29
Nov
2008
0

Satisfying Work and the Mother of Moses

Gladwell puts forth some interesting thoughts on working in a sweat shop in New York’s Garment District as opposed to taking a job as a day laborer in NYC. As difficult as sweatshop work proved to be, the work itself put workers in contact with the center of the industry. “If you are working in a small garment shop, your wages are low, and your conditions are terrible, and your hours are long, but you can see exactly what the successful people were doing, and you can see how you can set up your own job” (p. 149 Gladwell, 2008). Because the barrier to entry to starting one’s own business was relatively low ($50 could buy a couple of sewing machines), those with entrepreneurial skills started their own clothiers, apron shops or became suit makers. And here’s what happened:

When Borgenicht came home at night to his children he may have been tired and poor and overwhelmed, but he was alive. He was his own boss. He was responsible for his own decisions and direction. His work was complex: it engaged his mind and imagination. And in his work, there was a relationship between effort and reward: the longer he and Regina stayed up at night sewing aprons, the more money they made the next day on the streets. Those three things—autonomy, complexity, and a connection between effort and reward—are, most people agree, the three qualities that work has to have if it is to be satisfying. It is not how much money we make that ultimately makes us happy between nine and five. It’s whether our work fulfills us (pp. 158-9)

 

Researchers have tracked the paths the children of such entrepreneurs took. Inevitably the children of these small business owners become the professionals of the next generation—doctors, lawyers, etc.

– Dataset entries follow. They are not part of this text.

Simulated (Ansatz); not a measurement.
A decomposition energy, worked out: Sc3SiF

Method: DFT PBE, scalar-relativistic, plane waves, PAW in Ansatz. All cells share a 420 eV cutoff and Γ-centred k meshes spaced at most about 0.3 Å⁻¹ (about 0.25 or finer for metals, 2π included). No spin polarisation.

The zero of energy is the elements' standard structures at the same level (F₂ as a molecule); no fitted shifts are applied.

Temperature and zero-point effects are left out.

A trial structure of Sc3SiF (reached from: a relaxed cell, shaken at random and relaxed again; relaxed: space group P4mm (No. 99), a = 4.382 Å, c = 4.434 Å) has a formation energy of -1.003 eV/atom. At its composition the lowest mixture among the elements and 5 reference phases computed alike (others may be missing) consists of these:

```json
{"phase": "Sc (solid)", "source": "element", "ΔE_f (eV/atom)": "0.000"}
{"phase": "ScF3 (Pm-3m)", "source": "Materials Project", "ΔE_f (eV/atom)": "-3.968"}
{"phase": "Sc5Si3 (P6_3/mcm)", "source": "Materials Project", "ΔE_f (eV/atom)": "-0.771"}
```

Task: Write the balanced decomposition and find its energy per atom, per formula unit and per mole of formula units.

            When I talk to people about “What I should do with my life” I usually end up by drawing four intersecting ovals. The first is PASSION: “What would you really love to do? What do you wake up thinking about and go to sleep dreaming about?” The second is PROFICIENCY: “Do you have the skill set that accompanies your passion?” One can passionately want to be a professional baseball player but if one can’t hit a curve ball then it will never happen. The third is PULL: What needs to be done in the world that is not being done? Who is inviting you in and showing you love and favor?” God often guides us through those who initiate with us (Hosea 11:4—“I led them with cords of human kindness and with ties of love”). And the last of these is PAYCHECK (or as Keith Davy says, “God’s provision.”) Without this fourth factor, the intersection is just a hobby. It’s not until there is a value exchange created that there is a real job. Now where all four ovals intersect is the ideal job—what I call the “mother of Moses” job. Remember the story? Moses’ mother sets Moses in the water. Moses is retrieved by Pharaoh’s daughter who says, “Go hire one of the Hebrew women to nurse this child” (Exodus 2:7-9). Think about it…Moses’ mother was paid to do something she was created to do and to do something that she longed to do…had the skill to do. Her wonderful job had PASSION, PROFICIENCY, PULL, and a PAYCHECK. The mother of Moses job.